Home owners pumped £4bn of equity into their homes in Q4 2009, as low interest rates prompted them to pay off mortgage debt early.
Latest figures from the Bank of England show that £4bn was deposited between October and December 2009 – the seventh quarter in a row in which the amount home owners unlocked from their properties was negative.
But this compares with the £5.1bn that individuals paid off in Q3 2009, marking the fourth consecutive quarterly slowdown in the rate at which home owners are paying off mortgage debt. They paid off some £2.5bn during Q2 2009 and £7.1bn in Q1.
The level of repayments peaked in Q4 2008 when individuals injected £7.11bn into their properties, representing 3% of post-tax income, compared with only 1.6% of their post-tax income in Q4 2009.
Catherine Penman, head of property consultancy Carter Jonas, says making overpayments on mortgages may not be the best way of helping the economy,
She says: “While this is a positive development for the property market, either helping home owners out of negative equity or enabling them to secure better rates at lower LTVs, there are obvious ramifications for the economy as a whole.
“Clearly, the more that is spent on paying down mortgages the less can be spent on the high street, which is essential to the recovery of the economy.”

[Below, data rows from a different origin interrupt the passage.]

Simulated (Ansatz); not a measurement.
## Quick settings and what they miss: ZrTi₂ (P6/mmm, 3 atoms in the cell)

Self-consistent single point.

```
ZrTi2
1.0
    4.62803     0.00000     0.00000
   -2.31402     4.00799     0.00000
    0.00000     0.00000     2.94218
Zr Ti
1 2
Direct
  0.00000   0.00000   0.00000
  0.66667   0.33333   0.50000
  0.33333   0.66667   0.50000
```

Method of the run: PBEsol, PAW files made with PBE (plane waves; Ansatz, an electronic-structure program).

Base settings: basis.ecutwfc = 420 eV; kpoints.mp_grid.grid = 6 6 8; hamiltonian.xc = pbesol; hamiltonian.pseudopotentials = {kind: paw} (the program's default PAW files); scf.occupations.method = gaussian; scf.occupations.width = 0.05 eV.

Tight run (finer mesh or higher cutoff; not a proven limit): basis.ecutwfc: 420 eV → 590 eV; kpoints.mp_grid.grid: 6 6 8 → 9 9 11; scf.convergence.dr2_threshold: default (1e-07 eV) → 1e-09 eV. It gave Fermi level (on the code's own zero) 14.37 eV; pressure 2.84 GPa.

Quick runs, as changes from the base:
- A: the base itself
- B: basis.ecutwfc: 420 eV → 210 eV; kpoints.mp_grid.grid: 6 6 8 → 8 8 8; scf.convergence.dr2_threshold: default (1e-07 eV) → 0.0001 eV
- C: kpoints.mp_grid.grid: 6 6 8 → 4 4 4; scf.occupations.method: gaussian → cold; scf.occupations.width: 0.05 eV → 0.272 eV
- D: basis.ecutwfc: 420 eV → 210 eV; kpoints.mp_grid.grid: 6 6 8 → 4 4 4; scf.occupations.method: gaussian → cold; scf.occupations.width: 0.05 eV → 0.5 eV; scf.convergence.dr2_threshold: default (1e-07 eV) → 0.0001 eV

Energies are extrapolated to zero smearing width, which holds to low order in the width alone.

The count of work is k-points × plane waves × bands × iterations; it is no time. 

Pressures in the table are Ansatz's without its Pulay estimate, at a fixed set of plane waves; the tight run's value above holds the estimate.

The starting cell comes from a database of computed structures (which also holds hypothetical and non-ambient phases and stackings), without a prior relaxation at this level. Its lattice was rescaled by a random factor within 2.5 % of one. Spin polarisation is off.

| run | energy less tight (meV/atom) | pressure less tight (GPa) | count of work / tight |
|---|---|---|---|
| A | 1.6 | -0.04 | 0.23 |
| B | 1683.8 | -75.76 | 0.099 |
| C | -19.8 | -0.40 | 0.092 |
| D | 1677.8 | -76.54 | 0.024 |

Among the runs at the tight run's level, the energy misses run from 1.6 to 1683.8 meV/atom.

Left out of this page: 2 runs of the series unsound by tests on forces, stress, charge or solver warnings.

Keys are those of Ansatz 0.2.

She adds: “In the short term debt paydown is restraining property transaction levels although the fact that conservative spending is a priority for households is no bad thing given the profligacy of the past decade.”
Lloyds Banking Group recently said it will allow customers with variable rate mortgages to overpay by up to 20% with no financial penalty until March 31 2011.
Coventry Building Society has also recently launched a fixed rate deal that allows borrowers to make as many overpayments as they like without incurring a penalty.